SEOUL – A North Korean woman who along with her family sought asylum at the Japanese Consulate General in Shenyang, China, last May still feels disappointment over the way officials at the mission handled the incident, which resulted in their seizure by Chinese police.
In a recent interview with Kyodo News, Li Son Hee, 27, said that when she rushed into the consulate on May 8, 2002, with her husband, Kim Guan Chol, 29, their 3-year-old daughter, his mother and his younger brother, she thought officials there would help them.
When two Japanese officials came out from the office, she said, “I thought they might help us” but they “did nothing but watch Chinese police drag us out.”
The seizure of the North Korean asylum seekers drew global attention. A video camera had captured images of two screaming women and a girl being wrestled to the ground by Chinese police officers at the gate of the Japanese compound and dragged out.
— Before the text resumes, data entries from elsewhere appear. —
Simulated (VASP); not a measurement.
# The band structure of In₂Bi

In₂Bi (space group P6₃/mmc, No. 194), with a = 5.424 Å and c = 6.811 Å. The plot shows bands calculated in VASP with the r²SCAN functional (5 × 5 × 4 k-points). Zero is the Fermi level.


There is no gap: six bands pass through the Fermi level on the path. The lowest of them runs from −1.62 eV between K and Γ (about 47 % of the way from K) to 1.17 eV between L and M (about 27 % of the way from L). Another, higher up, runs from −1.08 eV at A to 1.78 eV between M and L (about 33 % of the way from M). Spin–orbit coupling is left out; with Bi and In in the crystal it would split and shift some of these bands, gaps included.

The husband and his brother slipped past the police and rushed to the visa section inside the compound, but were eventually apprehended there by Chinese police.
Li said her husband and his brother told her that consular officials made phone calls to discuss how to cope with the incident. She said she finds it hard to imagine that the Chinese police “ignored” the Japanese officials and detained the men on their own.
All five family members were held for around two weeks after the incident before being allowed to leave China. They arrived in South Korea last May 23.
The couple and their daughter now live in South Cholla Province, while his mother and his brother live in Seoul.
Li said they have found it difficult to adapt to life in South Korea, citing “discrimination.”
They live on a monthly income of about 1.05 million won (100,000 yen) — 800,000 won from the government plus 250,000 won she earns from cleaning apartment houses. Her husband studies at a vocational school.
The North Koreans are managing to make ends meet, and Li expressed optimism they will eventually be able to overcome their current difficulties.
On the subject of North Koreans who have fled their country and are in hiding in China, Li said she hopes the Chinese government will recognize them as refugees. It is easier for North Koreans to adapt to life in China than in South Korea because China still is a socialist country, she said.